A PATH THROUGH U.S. POP CULTURE

The site has struck a chord with young Muslims in and outside the United States. The discussion forum is the fastest-growing section of Islamica — and some of the conversation is probably off-color in the strictest Quranic sense. But it has clearly brought together young Muslims — Islamica’s founders report posts from at least 80 countries — especially people who are otherwise immersed in Western pop culture, much of it at odds with their families’ values.

Islamica’s line of clothing with Islamic slogans captures the Islamic, and ironic, sensibilities of its founders.

“Got Wudu?” reads one referring to ablutions prior to prayer. “Feel the Deen” says another, promoting the way of Islamic life. A shirt that reads “Brincess” is only funny if you know that there’s no letter P in Arabic.

To be sure, you have to be an insider to get some of these messages, but that is part of the point. Islamica wants to claim ground that is both American and Islamic to offer to their peers, many of them born to immigrants and raised in the United States or Canada.

“Islamica was formed as an identity-centric company, to provide Muslims with much-needed comedy, entertainment and a perspective that really hasn’t existed,” says Baig. That was in 1997, when the three men were in university.

The attacks on the United States in 2001 gave them added incentive to go forward. “Our original idea was driven home by 9/11. We need to provide a Muslim identity… and shatter that typecasting that we have seen.”

Adds Ahmed: “Nine-eleven was a wake-up call to stand up and say something. Muslims are far too passive, too quiet.... Our message is one of peace, happiness and comedy.…”

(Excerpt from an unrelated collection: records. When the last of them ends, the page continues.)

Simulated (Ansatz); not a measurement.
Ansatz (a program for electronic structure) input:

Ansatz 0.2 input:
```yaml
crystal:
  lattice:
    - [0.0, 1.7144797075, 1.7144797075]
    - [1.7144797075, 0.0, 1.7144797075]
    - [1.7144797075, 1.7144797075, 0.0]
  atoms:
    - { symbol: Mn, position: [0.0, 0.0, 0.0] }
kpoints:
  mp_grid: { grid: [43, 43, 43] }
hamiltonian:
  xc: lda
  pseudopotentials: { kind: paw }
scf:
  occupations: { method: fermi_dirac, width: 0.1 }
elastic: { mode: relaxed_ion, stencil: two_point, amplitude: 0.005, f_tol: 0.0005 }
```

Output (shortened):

It is also a business proposition. There are about 8 million Muslims in North America, a figure that is expected to double by 2014. A large portion of the population — about 43 percent — is between the ages of 16 and 30.

As a serious business, the partners are just moving the enterprise into full swing, having recently formed a limited partnership. But they say after several years of selling their apparel at Islamic conferences, they have a sense of the demand. In late October, their online shop will open for business. Their outreach to advertisers also begins in October, pushed forward by requests from businesses that came seeking advertising space before they had a plan in place.

High traffic to their site — nearly 2 million page views in the past six weeks — led them to recently revamp the whole thing. But as with most Web sites, profits are likely to trail traffic by a long stretch. Clothes with Islamic slogans remain their most lucrative endeavor.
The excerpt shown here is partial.